Born in 1904 in Romania, Juran came to the United States at the age of eight, when his family settled in Minneapolis, Minnesota. As a young man, Juran held over a dozen jobs ranging from selling newspapers to janitorial work before earning a degree in electrical engineering from the University of Minnesota.  

From 1924 to 1941, Juran worked as an engineer at Bell Laboratories’ Western Electric Hawthorne plant in Chicago, where his time overlapped with that of W. Edwards Deming. There he was exposed to the ideas of Walter Shewhart and became part of a new department focused statistical quality control, one of the first of its kind.  

Juran left Bell to work in the Lend-Lease Administration during World War II, after which he became a professor of industrial engineering at New York University. In 1951, he published his Quality Control Handbook, still widely considered a seminal text in quality control.

Experience in Japan

After World War II, Juran chose to continue his work in quality management rather than return to Bell. His reputation had grown globally, and in 1954, the Union of Japanese Scientists and Engineers (JUSE) invited him to Japan to discuss his quality control theories and techniques.  

At the time, Japan’s economy was still reeling from the effects of World War II, and leaders were looking for a new way forward. While visiting the country, Juran met with managers from different Japanese companies on how they could use quality control to improve their processes.  

The visit was a resounding success, and Juran visited the country nine more times to continue teaching his quality philosophy. Similar to Deming, his work there helped spark a revolution in quality in Japanese industry. This ultimately led to Japan gaining a competitive advantage in the global market as manufacturers there began producing higher quality vehicles at lower cost.  

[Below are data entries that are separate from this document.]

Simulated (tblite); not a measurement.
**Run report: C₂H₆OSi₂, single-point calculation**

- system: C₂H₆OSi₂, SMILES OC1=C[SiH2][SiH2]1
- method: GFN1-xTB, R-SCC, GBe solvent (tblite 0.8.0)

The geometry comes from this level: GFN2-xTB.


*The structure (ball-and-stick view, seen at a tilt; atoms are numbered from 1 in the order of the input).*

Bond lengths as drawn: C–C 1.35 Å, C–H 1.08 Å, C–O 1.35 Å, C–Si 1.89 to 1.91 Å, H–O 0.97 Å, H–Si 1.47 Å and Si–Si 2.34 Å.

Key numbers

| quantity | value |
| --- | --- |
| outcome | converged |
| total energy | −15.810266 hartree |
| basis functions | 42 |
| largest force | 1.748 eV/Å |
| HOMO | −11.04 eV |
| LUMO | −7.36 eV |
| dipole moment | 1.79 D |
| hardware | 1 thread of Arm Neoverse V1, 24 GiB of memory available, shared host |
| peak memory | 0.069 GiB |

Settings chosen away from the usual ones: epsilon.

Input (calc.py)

The development of the Lean methodology was also a byproduct of his work there, spreading across the globe to redefine quality as we know it.  

Contributions to Quality Management

Over the nearly 75 years Juran was actively working, he published hundreds of articles and papers, as well as over 30 books. Many of these books continue to be bestsellers, a testament to the lasting impact of Juran’s ideas in the field of quality. 

Foremost among these are the idea of the ‘vital few,’ as well as what’s known as the Juran Quality Trilogy. Juran was the first to identify how the Pareto principle or 80/20 rule could be used in quality management. The 80/20 rule is about separating the “vital few” from the “useful many,” for example identifying the 20% of defects that account for 80% of quality costs. 

The Juran Quality Trilogy is the foundation of quality in many manufacturing organizations today, and is comprised of three components: 

  1. Quality planning: Defining customer expectations and requirements at the design stage
  2. Quality control: Conducting ongoing checks to monitor processes and keep them in control
  3. Quality improvement: Proactively optimizing and refining processes to drive ever greater levels of quality  

Another element that made his approach unique was his focus on the human dimension of quality, recognizing disengagement in upper management as the primary roadblock to improvement. Solving this problem, he said, was the key to overcoming cultural resistance to change. 

As he put it, “Observing many companies in action, I am unable to point to a single instance in which stunning results were gotten without the active and personal leadership of the upper managers.” 

Today, this principle still stands as a fundamental tenet of quality culture. What Juran astutely recognized was that quality excellence goes beyond mere statistics, processes and tools. Rather, it depends on a personal commitment—starting at the top of the organization—to deliver high quality products that consistently meet and exceed expectations.